> On 28. Mar 2024, at 15:00, Nuno Teixeira <edua...@freebsd.org> wrote:
> 
> Hello all!
> 
> Running rack @b7b78c1c169 "Optimize HPTS..." very happy on my laptop (amd64)!
> 
> Thanks all!
Thanks for the feedback!

Best regards
Michael
> 
> Drew Gallatin <galla...@freebsd.org> escreveu (quinta, 21/03/2024 à(s) 12:58):
> The entire point is to *NOT* go through the overhead of scheduling something 
> asynchronously, but to take advantage of the fact that a user/kernel 
> transition is going to trash the cache anyway.
> 
> In the common case of a system which has less than the threshold  number of 
> connections , we access the tcp_hpts_softclock function pointer, make one 
> function call, and access hpts_that_need_softclock, and then return.  So 
> that's 2 variables and a function call.
> 
> I think it would be preferable to avoid that call, and to move the 
> declaration of tcp_hpts_softclock and hpts_that_need_softclock so that they 
> are in the same cacheline.  Then we'd be hitting just a single line in the 
> common case.  (I've made comments on the review to that effect).
> 
> Also, I wonder if the threshold could get higher by default, so that hpts is 
> never called in this context unless we're to the point where we're scheduling 
> thousands of runs of the hpts thread (and taking all those clock interrupts).
> 
> Drew
> 
> On Wed, Mar 20, 2024, at 8:17 PM, Konstantin Belousov wrote:
>> On Tue, Mar 19, 2024 at 06:19:52AM -0400, rrs wrote:
>>> Ok I have created
>>> 
>>> https://reviews.freebsd.org/D44420
>>> 
>>> 
>>> To address the issue. I also attach a short version of the patch that Nuno
>>> can try and validate
>>> 
>>> it works. Drew you may want to try this and validate the optimization does
>>> kick in since I can
>>> 
>>> only now test that it does not on my local box :)

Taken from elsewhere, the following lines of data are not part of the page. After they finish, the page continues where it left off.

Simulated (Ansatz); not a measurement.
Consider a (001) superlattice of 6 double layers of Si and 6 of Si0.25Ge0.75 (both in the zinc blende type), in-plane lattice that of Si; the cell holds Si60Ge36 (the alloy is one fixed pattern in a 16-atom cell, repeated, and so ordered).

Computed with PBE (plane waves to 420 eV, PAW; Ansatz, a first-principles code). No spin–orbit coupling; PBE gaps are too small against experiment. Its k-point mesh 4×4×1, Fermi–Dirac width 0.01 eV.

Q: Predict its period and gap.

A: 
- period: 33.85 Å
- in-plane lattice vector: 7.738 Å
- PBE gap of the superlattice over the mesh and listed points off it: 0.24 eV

>> The patch still causes access to all cpu's cachelines on each userret.
>> It would be much better to inc/check the threshold and only schedule the
>> call when exceeded.  Then the call can occur in some dedicated context,
>> like per-CPU thread, instead of userret.
>> 
>>> 
>>> 
>>> R
>>> 
>>> 
>>> 
>>> On 3/18/24 3:42 PM, Drew Gallatin wrote:
>>>> No.  The goal is to run on every return to userspace for every thread.
>>>> 
>>>> Drew
>>>> 
>>>> On Mon, Mar 18, 2024, at 3:41 PM, Konstantin Belousov wrote:
>>>>> On Mon, Mar 18, 2024 at 03:13:11PM -0400, Drew Gallatin wrote:
>>>>>> I got the idea from
>>>>>> https://people.mpi-sws.org/~druschel/publications/soft-timers-tocs.pdf
>>>>>> The gist is that the TCP pacing stuff needs to run frequently, and
>>>>>> rather than run it out of a clock interrupt, its more efficient to run
>>>>>> it out of a system call context at just the point where we return to
>>>>>> userspace and the cache is trashed anyway. The current implementation
>>>>>> is fine for our workload, but probably not idea for a generic system.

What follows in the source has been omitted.